Real Programming with AWK

by Alan Bradley

The purpose of this article is to demonstrate that real programs can be and are written using the AWK programming language. When I first started working with UNIX, going back 10 years now, no one I knew used anything but shell scripts or AWK to write programs. Even now, I still frequently use AWK to create backup scripts and the like. Often people think that AWK can be used for only basic text manipulation tasks, such as cutting a column from a file, or for system administration tasks, such as killing a process. This is not the case; AWK is effective for a number of programming applications. The examples in this article make use of the standard GNU AWK that ships with Red Hat Linux.

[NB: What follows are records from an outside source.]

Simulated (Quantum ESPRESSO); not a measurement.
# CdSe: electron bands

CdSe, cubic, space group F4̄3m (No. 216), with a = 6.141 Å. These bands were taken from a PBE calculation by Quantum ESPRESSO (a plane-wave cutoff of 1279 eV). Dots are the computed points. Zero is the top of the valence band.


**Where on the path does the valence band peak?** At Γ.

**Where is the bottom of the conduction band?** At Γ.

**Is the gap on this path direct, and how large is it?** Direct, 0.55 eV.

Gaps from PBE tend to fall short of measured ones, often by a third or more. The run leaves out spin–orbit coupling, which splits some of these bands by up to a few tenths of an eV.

Let's use a scenario in which your boss comes to you complaining that the accounting department needs a program that prints invoices using the Sales and Client files from the accounting system. The problem is the C programmer and the Perl guru both are out sick.

"Not a problem", you say, "I can do that for you."

"What?", says the boss. "You don't know C or Perl".

"Not to worry, I know AWK."

The boss looks on disbelieving, but being in a bit of a fix he hands you the specs and says, "Surprise me".

Take a look at the specs first. We have a sample Sales file (Listing 1), which contains columns for Stock Code, Client Code, Quantity of Item purchased, Item Description and Unit Price of Item. We also have a sample from the Client file (Listing 2), with the columns Client Name, Client Code, Address Line 1, Address Line 2, Address Line 3, Postal/Zip Code and Telephone Number. Notice that the Sales file records use commas as the field delimiter, while the Client file uses a tilde as the field delimiter. The specs ask for invoices to be printed using the A P Building Supply address in the top right hand corner, followed by the Client name and address on the left hand side of the invoice. Underneath that we want a heading consisting of the Stock Code, Item Description, Quantity, Unit Price and Total. Then, for each item a customer bought, we want a separate line with the item's Stock Code, Description, Quantity Purchased, Unit Price and Total. At the end of the invoice we want a grand total in the Total column. The Sales file and the Client file are provided sorted in order of Client Code.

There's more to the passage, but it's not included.